When I first thought of teaching an intensive summer seminar on New York’s downtown scenes — which I just wrapped up last Friday — I planned only to teach the 1970s. Gearing up to write my 33 1/3 volume on Television’s Marquee Moon, I wanted to immerse myself in a broad range of materials from the period detailing a number of overlapping downtown arts scenes.
I quickly realized, though, that much of what I wanted to do with the 70s in class required some understanding of the area’s arts scenes in the 1960s, and so I decided to expand the timeframe to 1960-80. When the final reading list was drawn up, I’d reached back even further: I had a hunch that the work of some particular downtown arts pioneers who created seminal works in the 1950s — Allen Ginsberg and John Cage, especially — would become threads that would weave through the entire course.

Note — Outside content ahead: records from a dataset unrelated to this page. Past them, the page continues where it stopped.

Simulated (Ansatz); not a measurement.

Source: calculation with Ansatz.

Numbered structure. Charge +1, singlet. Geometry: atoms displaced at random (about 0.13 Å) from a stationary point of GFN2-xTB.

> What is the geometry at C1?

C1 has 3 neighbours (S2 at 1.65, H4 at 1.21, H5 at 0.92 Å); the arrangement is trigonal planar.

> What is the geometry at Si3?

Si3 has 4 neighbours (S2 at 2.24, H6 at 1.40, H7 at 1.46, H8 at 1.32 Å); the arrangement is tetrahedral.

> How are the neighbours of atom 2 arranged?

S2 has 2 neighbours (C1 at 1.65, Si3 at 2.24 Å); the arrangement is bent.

Turns out I was right in both cases, but especially in Ginsberg’s. (Other people whose work proved to have lasting effects on the downtown scenes we discussed include O’Hara and Warhol.) Almost without fail, Ginsberg turned up in every day’s discussion over the course of our two weeks, either as a direct influence, a character, a mentor, or a commentator. His appearances ranged from the goofy parka-wearing, pot-smoking version of himself in Pull My Daisy to the author of Howl (which in turn authorized The Fugs’ memorable “I Saw the Best Minds of My Generation Rock”) to the prophet wandering in the background of Dylan’s “Subterranean Homesick Blues” in Pennebaker’s Dont Look Back. Jonas Mekas captured him plotting with Barbara Rudin and other LES lefties in the 1960s (we watched the second reel of Walden) and as a fixture on the LES poetry scene he popped up in several of the pieces we read by our friend Daniel Kane. Ginsberg offered astute commentary on Dylan’s lyrics in a PBS documentary on the history of rock and roll. He provided a very memorable scene in Jim Carroll’s memoir Forced Entries, worked with — and claimed to deflower — the downtown composer and scene-crosser Arthur Russell, and befriended Patti Smith. He lived in the same building as both Russell and the members of Television. (Richard Hell still lives there.) In Steven Sebring’s Patti Smith: Dream of Life, which was the very last thing, along with Smith’s Just Kids, that we considered for this course, we see Patti’s very emotional reading at a Ginsberg memorial; later in the film she chants the “Footnote to Howl,” offering all the evidence anyone should need that even Ginsberg’s most idiosyncratic work holds up under someone else’s voice.
I’m still trying to work out exactly what it was that made Ginsberg’s legacy so unique in the materials we discussed. Although I opted not to show it to the class, I privately viewed a late-1980s odd-ball documentary on East Side poetry, Maria Beatty’s Gang of Souls: A Generation of Beat Poets, in which nearly every poet interviewed, including younger writers and musicians such as Richard Hell, Lydia Lunch, and Jim Carroll, singles out Ginsberg as the towering figure of twentieth-century New York writing. Cage’s influence on musicians and artists, by contrast, was subtle, almost imperceptible, though still very much in place. Perhaps Ginsberg seemed to matter because he offered such a clear model for how to make a scene and how to canonize one’s comrades. But he also seemed to matter because he was, quite simply, on the scene for so long, taking an interest in younger writers’ work (and more), offering advice, continuing to read in public. O’Hara mattered as an icon in his early death (and a pioneer of a poetics that clearly took hold among other New York School poets); O’Hara also drew young, aspiring poets to the city, but that hands-on influence was cut short. Warhol mattered as a media mastermind and behind-the-scenes manipulator. But Ginsberg just seemed to be there wherever we turned, presiding, prodding, provoking. In the history of late-twentieth-century New York writing it’s difficult, I’m finding, to come up with someone whose life and work had broader impact.
Ginsburg just hung out. It was the coolest thing and he was always right there, in your scene without asserting any dominance over it.
This was the late 70’s, in the punk-to-new wave change over. Allen would show up at our place on the upper west side, visiting a newphew, hang out while we rehearsed, watch us get stoned, smile, walk down Amsterdam with us, laugh about things, then slip away. He was watchful, unobtrusive and celebratory. Our lives weren’t good or bad as statements. They were just our lives.
We really appreciated him for that.
Thanks, DRM — I’ve really appreciated your comments here over time. This was a fun one.